Cross-Machine Coordination

Run agents on remote machines. Your laptop runs the TUI. A workbench, GPU box, or cloud instance runs the agents. One grid, multiple hosts.

How It Works

Two modes of initech, one binary:

MacBook (TUI mode)                    Workbench (headless mode)
+-----------------------------+        +-------------------------+
| initech                     |  TCP   | initech serve           |
|                             |<------>|                         |
| super       [local]        | :7391  | eng1  [local PTY]       |
| pm          [local]        |        | eng2  [local PTY]       |
|                             |        | eng3  [local PTY]       |
| workbench:eng1 [R]         |        +-------------------------+
| workbench:eng2 [R]         |
| workbench:eng3 [R]         |
+-----------------------------+

Remote agents display as host:agent [R] in the TUI grid, ribbon, and overlay. You navigate between local and remote panes uniformly with Alt+arrows. Keyboard input to a focused remote pane flows over the TCP connection.

Setup Walkthrough

1. Remote machine (workbench)

Install initech, create a project directory, and configure for headless mode:

$ curl -fsSL https://initech.sh/install.sh | bash
$ mkdir myproject && cd myproject
$ initech init

Edit initech.yaml to configure headless mode:

project: myproject
root: /home/you/myproject
peer_name: workbench
mode: headless
listen: ":7391"
token: your-shared-secret
roles:
    - eng1
    - eng2
    - eng3

Start the daemon:

$ initech serve
  Listening on :7391 (peer: workbench)
  Started eng1, eng2, eng3

The daemon launches agents and waits for TUI clients. Agents keep running even when no client is connected.

2. Local machine (laptop)

In your project's initech.yaml, add a remotes block pointing to the workbench:

project: myproject
root: /Users/you/myproject
peer_name: laptop
roles:
    - super
    - pm
remotes:
    workbench:
        addr: "192.168.1.100:7391"
        token: your-shared-secret

3. Launch

$ initech

The TUI starts local agents (super, pm) and connects to the workbench. Remote agents (eng1, eng2, eng3) appear in the grid alongside local ones. You're now running 5 agents across 2 machines from one terminal.

Addressing Remote Agents

Use host:agent format for cross-machine communication:

# Send from laptop to workbench agent
$ initech send workbench:eng1 "fix the auth bug"

# Peek at a remote agent
$ initech peek workbench:eng2 -n 10

# Remote agent sends back to local
$ initech send laptop:super "[from eng1] ini-42: ready for QA"

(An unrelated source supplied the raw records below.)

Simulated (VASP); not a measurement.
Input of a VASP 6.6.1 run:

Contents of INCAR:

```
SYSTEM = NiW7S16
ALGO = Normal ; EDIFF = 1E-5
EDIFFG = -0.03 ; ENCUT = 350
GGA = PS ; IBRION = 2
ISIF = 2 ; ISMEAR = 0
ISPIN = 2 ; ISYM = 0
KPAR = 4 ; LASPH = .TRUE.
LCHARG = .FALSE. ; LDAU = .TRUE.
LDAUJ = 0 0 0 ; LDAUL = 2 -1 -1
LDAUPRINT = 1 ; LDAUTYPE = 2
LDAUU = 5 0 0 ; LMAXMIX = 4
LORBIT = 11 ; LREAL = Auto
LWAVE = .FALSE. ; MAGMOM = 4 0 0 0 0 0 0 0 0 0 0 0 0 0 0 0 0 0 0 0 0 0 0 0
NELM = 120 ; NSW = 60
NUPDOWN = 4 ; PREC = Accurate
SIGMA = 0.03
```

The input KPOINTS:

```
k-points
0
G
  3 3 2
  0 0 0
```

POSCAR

Bare names (without host:) always resolve to local agents. No implicit cross-machine routing.

Use initech peers to see all connected machines and their agents:

$ initech peers
  PEER        AGENTS
  local       super pm
  workbench   eng1 eng2 eng3

Auto-Reconnect

If the network drops, the TUI automatically reconnects to the remote daemon. Remote agents are marked as disconnected in the grid until the connection is restored. No agent work is lost on the remote side because the PTYs never stopped running.

On reconnect, the daemon replays recent terminal output for each pane so you see current content immediately, not a blank screen that fills in over time.

Daemon Persistence

The headless daemon keeps agents running when no TUI client is connected. You can disconnect your laptop, close it, and reconnect later. This is analogous to how tmux server persists when the client detaches, but with initech's agent awareness and message delivery guarantees.

Security

Cross-machine connections are authenticated with a shared bearer token. Both sides must use the same token value. The token is sent during the connection handshake and validated before any data is exchanged.

The transport is raw TCP with no application-level encryption. This is designed for trusted networks:

The daemon can control agent processes (start, stop, restart) and inject text into their terminals. Treat the token like a password.